The discussion was hosted by Tom Cardwell and the invited speakers were Simon Burton, Kaye Donachie, Mark Fairnington and Nadine Feinson.

You can find biographies and downloadable details from the event below.

What Painting Knows – a panel discussion

 

Welcome to paintingresearch at Wimbledon’s first public event

 

 

Welcome: Zoë Mendelson, Pathway Leader (Acting) for BA Fine Art Painting at Wimbledon College of Arts

Introduction and event Chair: Tom Helyar-Cardwell

Panel: Simon Burton, Kaye Donachie, Mark Fairnington, Nadine Feinson

 

 

Simon Burton’s paintings explore the complexity, mystery and uncertainty of the individual’s experience in the modern world. His painting is always on a threshold, on an edge of realization; his works are instable and indirect in the way they are generated as well as the images themselves. This vulnerability of the image and the anxiety of its existence are at the core of his painting.

 

Simon Burton was born in 1973 in Yorkshire, England and currently lives and works in London. He studied as an undergraduate at The University of Brighton in 1992-95 and graduated with a Master's Degree in Painting from the Royal College of Art London in 1997.

 

Recent solo shows include 'Between cave and gate', ARTARY Gallery, Stuttgart (2012), Nowhere Men at Arch 402 Gallery, London (2011), Under the Sign of Saturn at Kookmin Gallery, Seoul (2007).

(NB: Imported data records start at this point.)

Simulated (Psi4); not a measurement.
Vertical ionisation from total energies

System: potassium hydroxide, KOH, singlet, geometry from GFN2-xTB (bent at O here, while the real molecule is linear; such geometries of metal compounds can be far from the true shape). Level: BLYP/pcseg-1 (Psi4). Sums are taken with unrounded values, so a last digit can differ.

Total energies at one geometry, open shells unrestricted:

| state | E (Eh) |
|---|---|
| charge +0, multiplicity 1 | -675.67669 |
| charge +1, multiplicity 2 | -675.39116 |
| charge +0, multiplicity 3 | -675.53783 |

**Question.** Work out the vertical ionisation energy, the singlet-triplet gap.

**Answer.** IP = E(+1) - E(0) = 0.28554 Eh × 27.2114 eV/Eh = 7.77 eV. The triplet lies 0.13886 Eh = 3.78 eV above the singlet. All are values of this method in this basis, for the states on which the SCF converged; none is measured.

Recent group shows include: Contemporary British Drawing, Xi'an Academy of Fine Arts, China, WET and DRY, Hastings, Rugby Collection 2015, Rugby Museum and Art Gallery, Opinion Makers 2, curated by LUBOMIROV-EASTON, London. His work has been collected widely, both in the UK and abroad. 

 

 

Tom Helyar-Cardwell uses painting as a means to explore the potential of objects to act as crossing points for successive layers of cultural and subcultural narrative.

 

Societies have always produced decorative objects as a focus for veneration or expression of belief. This current project focuses on the customised ‘battle jackets’ of heavy metal fans, garments that are visual expressions of contemporary subculture but which have roots in ancient traditions of symbolic decoration on clothing and skin.

 

Often a single item will contain multiple references, pointing to distinct image traditions that acquire new meaning with each cultural utterance. Other works combine apparently disparate references in a single image that places the components in imaginative dialogue with one another.

 

Tom Cardwell is currently a PhD researcher at CCW. Recent exhibitions include ‘Artefacts’, James Freeman Gallery, London (2015), ‘Fragmented Narration’, Estudio Lamina, Sao Paolo (2014) and ‘Faith Once More’, Herbert Read Gallery, Canterbury (2014).

 

 

Mark Fairnington is a painter who lives and works in London. He is Reader in painting at Wimbledon College of Arts. His work has resulted principally from research projects with Museums and museum collections sustaining a visual examination of the idea and image of the specimen.

 

In 1998 the exhibition Heavier Than Air at the Imperial War Museum in London followed a two-year residency to research the Museum's archive and collections.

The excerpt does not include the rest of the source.